This post is written by Zainab Abdali, the graduate summer intern for the Living West as Feminists project. 

9 am in Houston. I sit down at my desk with a cup of coffee, open up my laptop, and put my headphones on. I hit play. The conversation that I listen to is wide-ranging – it covers settler colonialism, motherhood, birdwatching, generational trauma, academia, and many other topics. The conversation is taking place in Texas or New Mexico or Montana or Colorado or Utah or Idaho – other than Texas, all states I have never been to. I know the person asking questions – my internship supervisor and professor, Krista Comer – but not the people being interviewed, who are feminist scholars and colleagues of Dr. Comer’s and with whom I’ve communicated only via email to collect release forms and writing samples.

But as I transcribe these conversations, I feel strangely connected to each of the people being interviewed. One reason for this is that transcription necessarily requires close listening. You have to pay attention to every word – zoning out for even a few seconds means having to go back and replay the audio. Even if I am listening carefully, sometimes I can’t understand what is said, and need to rewind a word or a sentence multiple times to be able to figure it out. When they name someone or some place, I spend some time Googling to make sure I got the spellings right– having had my own name misspelled and mispronounced by everyone from baristas to professors for years, I am very particular about getting names right. I am using an AI program to auto-transcribe, but the software often misspells or misinterprets certain words, especially those in Spanish, doesn’t catch a word or phrase said in a softer tone, and does not transcribe sounds at all. Birds chirping. Plane flying overhead. Car driving by. Kids playing in the background. Dog barking. Krista and interviewee laughing. I write these down in parentheses so that the transcription is a fuller record of the interview, paying attention to more than just the words, paying attention to the sounds of the place that the conversation is happening.

By the time I am done transcribing an interview, I have spent hours listening to a person’s voice, and I’ve come to recognize their speech patterns, the particular cadence of their voice. But the sense of familiarity I feel with them is due to more than just carefully listening to them. It is also because of what they say. Many of the women being interviewed discuss their complicated relationship to the word “feminism,” especially the women of color, for whom feminism was not something arrived at easily in a sudden moment of revelation, but something that took years of negotiation to claim and reclaim. Many point to college and certain college courses as an important period in their journey to feminism. Some discuss how their feminism is tied to having a strong community of women around them who support them. Some discuss their complicated connection to “home” or a home place. Again and again, I am struck by how closely I can relate to the experiences of these women whom I have never met and who have vastly different backgrounds than my own.
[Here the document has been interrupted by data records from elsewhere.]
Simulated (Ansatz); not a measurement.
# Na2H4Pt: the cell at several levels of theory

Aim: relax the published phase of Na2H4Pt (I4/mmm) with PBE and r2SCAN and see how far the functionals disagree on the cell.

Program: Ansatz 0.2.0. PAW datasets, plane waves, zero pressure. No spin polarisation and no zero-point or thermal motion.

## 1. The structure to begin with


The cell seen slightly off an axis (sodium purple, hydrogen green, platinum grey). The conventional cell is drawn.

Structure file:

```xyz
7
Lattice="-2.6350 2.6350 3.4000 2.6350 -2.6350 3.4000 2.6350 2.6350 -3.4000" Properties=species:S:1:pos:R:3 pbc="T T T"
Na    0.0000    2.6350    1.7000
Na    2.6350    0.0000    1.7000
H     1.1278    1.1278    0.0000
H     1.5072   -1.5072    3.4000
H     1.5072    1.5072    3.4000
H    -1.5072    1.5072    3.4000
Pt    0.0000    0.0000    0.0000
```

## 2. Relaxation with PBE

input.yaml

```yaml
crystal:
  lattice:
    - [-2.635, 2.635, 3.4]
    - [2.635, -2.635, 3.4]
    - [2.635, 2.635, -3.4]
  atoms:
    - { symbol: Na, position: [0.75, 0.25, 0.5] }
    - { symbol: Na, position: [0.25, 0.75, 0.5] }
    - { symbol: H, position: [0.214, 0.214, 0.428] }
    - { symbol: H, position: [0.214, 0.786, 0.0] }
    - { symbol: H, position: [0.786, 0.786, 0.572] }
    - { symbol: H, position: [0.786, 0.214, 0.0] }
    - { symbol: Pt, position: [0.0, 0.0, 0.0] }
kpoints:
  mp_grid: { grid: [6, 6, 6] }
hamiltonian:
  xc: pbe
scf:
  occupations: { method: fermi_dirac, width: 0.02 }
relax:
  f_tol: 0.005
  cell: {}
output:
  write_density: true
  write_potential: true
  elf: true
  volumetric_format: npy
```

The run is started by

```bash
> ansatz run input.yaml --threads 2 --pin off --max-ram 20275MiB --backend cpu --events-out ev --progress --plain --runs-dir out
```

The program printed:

When I was a junior in college, I remember excitedly telling my advisor and mentor, Carol Fadda, who is an Arab American professor of English at Syracuse, that while doing research for my undergraduate thesis, I had started reading this bridge we call home. I remember I told her how exhilarating it was to be reading this collection of writings by primarily women of color feminist scholars, including Muslim and Arab American feminists, and how I felt like I was reading my own experiences within its pages – a rare feeling for me, since at that time I hadn’t come across many feminist texts that centered women of color or that I felt I could relate to. And I remember Carol growing emotional as well, telling me that it was moving for her to see me find this book and these essays, because she herself could remember first coming across this book (and the original collection, This Bridge Called My Back) and feeling that same sort of excitement, that same sort of comfort of knowing you are not alone. Several of the contributors to this bridge we call home also mention what the original collection meant to them when they first encountered it: Renée M. Martínez refers to it as having the impact of a mother, a sister, a compañera; and one of the editors, AnaLouise Keating, writes of her first encounter with This Bridge Called My Back as a kind of coming home.I bring up this anecdote because to me, this is one of the most powerful aspects of feminist scholarship, and this is what the Living West as Feminists project is fundamentally about – creating a space for feminists to come home to by talking, reading, and writing about our complex relationships to feminism and to place, and reflecting on our relationships with each other. Creating feminist rest areas, to use the term Dr. Comer has used on this blog.

Before I started this internship early in the summer, I had been nervous about spending two months working entirely from home, just sitting in front of my computer. I started my PhD in Fall 2020, so I was already exhausted from having done a whole year, my very first year of graduate studies, fully online, without the kind of in-person community of peers that had been so important for me in my undergraduate years. And now, here I was, about to start an internship where my tasks were primarily transcribing interviews, sending emails, organizing files, and website management – all done from home.

What I’ve come to realize as summer draws to a close is that Living West as Feminists has been able to cultivate a community of its own. Rather than feeling isolated during this summer, I found myself a part of a network of feminist scholars who are willing to connect their academic or professional work to their lived experiences, who approach concepts like feminism, settler colonialism, migration, borders as not only theoretical or academic topics, but as frameworks that tangibly shape or have shaped their lives.

As much as we talk about lived experience in academia, it’s still difficult to move away from the idea that real expertise somehow requires an impersonal, unbiased, objective approach to the theoretical concepts we study. But in the feminist rest area that all the people involved in Living West as Feminists have collectively created, the personal stakes of feminist theory and settler colonialism studies are made clear, and relationality, not some kind of distanced objectivity, is the defining feature of the project. Going into the second year of my graduate studies with all the surrounding uncertainty about how “normal” the academic year will be, not to mention the ever-present realization about the dire state of the job market and the humanities in general, it is communities like the one we have collectively built this summer through LWAF that provide me with a sense of comfort, and convince me of the possibility of creating something that people can come home to.